Once again, nothing as I anticipated….a very international, clean and liveable metropolis. It was interesting to visit a city that does not boast one tourist attraction after another; rather the neighborhoods and markets are what draw people about. And this is what I usually do, wander the streets to see how the locals live and what they do everyday.

This seems like a place where anybody can find a pocket that suits them. The diversity of people make it easy to communicate and find your way around. The food, shopping and nightlife are definitely the highlights of the city but there are also many cultural and historical areas.
The thing I found most shocking was the French/European influence, this is partially because of my lack of knowledge about the city’s history, but it is incredibly apparent on all the major streets. The main boulevards are lined with trees and beaux-arts buildings while parks had cafes and cute cast iron benches and lamp posts. Yet if you look beyond the main drag, and meander down the alleys they are filled with noodle houses, hanging laundry and tons of little Asian shops, that I have no idea what they do! So its a nice contrast for foreigners, to have a familiar starting point and then work your way deeper into the Chinese culture.

 I loved the street food here, on every corner there are food carts. Usually consisting of a guy with a wok or BBQ. For a buck I usually got a noodle bowl with some bean sprouts and veggies. I even found an eggroll!! I was beginning to think it was an American invention, and sort of still do since I didn’t realize it was anything like an eggroll until I bit into it. It looked more like a burrito and it was fried in a pan and had no plum sauce, but it was still delicious and massive!
There is tons of shopping here and I went a little wild… a fun street was Donghai, that had old antique stuff like communist propoganda posters and Mao pins; I was hoping for a Chinese finger trap but no luck here! Mostly dirty metal collectibles and souvenirs, but I finally got my haggling on! Its pretty fun after you understand that they like bargaining, and when they don’t speak any English you have to throw prices back and forth on a calculator.
I also visited some gardens and the old town, which is touristy new buildings in traditional Chinese style, but very pretty. Also I had to check out Pudong, the new financial district, with some of China’s tallest buildings.
All of which are tall shiny skyscrapers that look like they popped up overnight in any part of the world. I liked one part of it that had a raised walking roundabout and the waterfront promenade where I took a quick snooze!

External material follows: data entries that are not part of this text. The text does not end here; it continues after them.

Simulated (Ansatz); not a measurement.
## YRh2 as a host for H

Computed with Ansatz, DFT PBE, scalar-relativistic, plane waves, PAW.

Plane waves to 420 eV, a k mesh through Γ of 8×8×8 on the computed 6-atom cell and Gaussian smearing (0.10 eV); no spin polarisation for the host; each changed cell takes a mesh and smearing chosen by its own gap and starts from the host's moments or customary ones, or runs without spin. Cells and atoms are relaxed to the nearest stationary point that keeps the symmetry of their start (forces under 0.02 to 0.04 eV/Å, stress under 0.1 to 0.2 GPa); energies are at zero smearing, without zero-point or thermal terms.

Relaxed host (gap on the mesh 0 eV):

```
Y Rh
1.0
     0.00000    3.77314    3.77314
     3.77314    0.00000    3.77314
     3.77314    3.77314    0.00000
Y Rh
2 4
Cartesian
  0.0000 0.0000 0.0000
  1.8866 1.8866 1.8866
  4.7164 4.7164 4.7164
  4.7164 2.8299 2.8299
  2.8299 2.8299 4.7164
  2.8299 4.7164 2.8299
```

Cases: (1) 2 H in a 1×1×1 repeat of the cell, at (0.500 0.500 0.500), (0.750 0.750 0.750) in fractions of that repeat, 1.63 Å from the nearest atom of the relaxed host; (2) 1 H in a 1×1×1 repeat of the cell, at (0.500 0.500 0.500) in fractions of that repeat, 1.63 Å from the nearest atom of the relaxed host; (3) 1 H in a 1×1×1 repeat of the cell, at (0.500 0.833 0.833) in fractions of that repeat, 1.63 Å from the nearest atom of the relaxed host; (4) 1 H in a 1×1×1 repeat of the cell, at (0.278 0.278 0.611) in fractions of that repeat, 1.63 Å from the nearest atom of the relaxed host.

* On a side note as to why there are no pictures for this part of my trip is that my camera messed up and wont acknowledge the photos. But thanks to a Peruvian guy I met at the hostel, I was able to recover them and will upload them when I have a safe computer to use.

So thumbs up for Shanghai! I could have stayed longer but after going over budget once again, its a good thing I am leaving… off to Hangzhou, where the Chinese go for a getaway!